Dec. 17 (Bloomberg) -- Turkey’s central bank took measures to curb lending by banks and also cut the benchmark interest rate, signaling its determination to prevent a possible credit bubble and slow capital inflows.

The central bank in Ankara increased the reserve ratio for deposit and savings accounts of up to one month to 8 percent from 6 percent, it said in the Official Gazette today. The reserves decision was signaled yesterday as the bank lowered the benchmark one-week repo rate to 6.5 percent from 7 percent.

The government and central bank are concerned that banks are lending too much -- consumer borrowing has increased an average of 0.9 percent per week this year. The lending boom has helped bring economic growth of 8.9 percent in the first three quarters, more than four times the rate in Europe.

“They need to do things now to slow credit growth and stop the economy from overheating,” Christian Keller, chief economist for European emerging markets at Barclays Capital in London, said in a phone interview.
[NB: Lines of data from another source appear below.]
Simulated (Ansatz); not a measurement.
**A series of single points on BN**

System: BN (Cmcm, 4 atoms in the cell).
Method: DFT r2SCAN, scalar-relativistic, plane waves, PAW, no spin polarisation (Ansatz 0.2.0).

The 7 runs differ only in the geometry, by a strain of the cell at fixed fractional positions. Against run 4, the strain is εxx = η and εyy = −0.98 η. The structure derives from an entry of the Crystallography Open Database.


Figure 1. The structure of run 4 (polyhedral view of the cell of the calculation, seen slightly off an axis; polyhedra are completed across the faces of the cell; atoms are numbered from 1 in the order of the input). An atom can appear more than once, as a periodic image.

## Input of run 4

Turkey’s lira declined to a five month low, losing 1.9 percent to 1.5516 at 6:25 p.m. in Istanbul. Banks led a decline of 1.4 percent in the main ISE National 100 index. Yields on two year benchmark bonds rose 14 basis points to 7.44 percent.

The central bank also raised minimum monthly payments on credit cards to between 25 percent and 40 percent of outstanding debt from a previous 20 percent. Meanwhile the banking regulator in Ankara said it will police mortgage lending more stringently.

Banks May Suffer

Turkiye Vakiflar Bankasi TAO, which will need to set aside extra provisions worth about 5 percent of estimated profit next year because of the higher reserve requirements, and Turkiye Is Bankasi AS will be among the worst-hit banks, Istanbul-based broker Ekspres Invest said in an e-mailed report. Vakifbank dropped 3.3 percent to 3.77 liras and Isbank 2.9 percent to 5.34 liras.

The reserve requirement declines to 7 percent for deposits with a term of one to six months, 6 percent for those up to a year and 5 percent for longer than a year. The ratio was set at 8 percent for liabilities other than deposits. It was previously 6 percent for all lira liabilities.

The banking regulator will appoint independent surveyors to ensure properties are valued correctly, helping to prevent a bubble in the market, an official at its office in Ankara said on the usual condition of anonymity. Houses in Turkey are sometimes overvalued during a mortgage application, meaning the maximum 75 percent of the property’s value banks can lend as a mortgage may actually cover the whole of the purchase price, requiring no deposit to be paid.

Lower rates and higher reserve requirements may also help restrain the current-account deficit, which has soared as capital inflows strengthen the lira and stronger domestic demand pulls in more goods from abroad, central bank deputy governor Erdem Basci wrote last weekend. The gap widened to $40.8 billion, or about 5.6 percent of GDP, in the 12 months to October as imports surged and export growth slowed.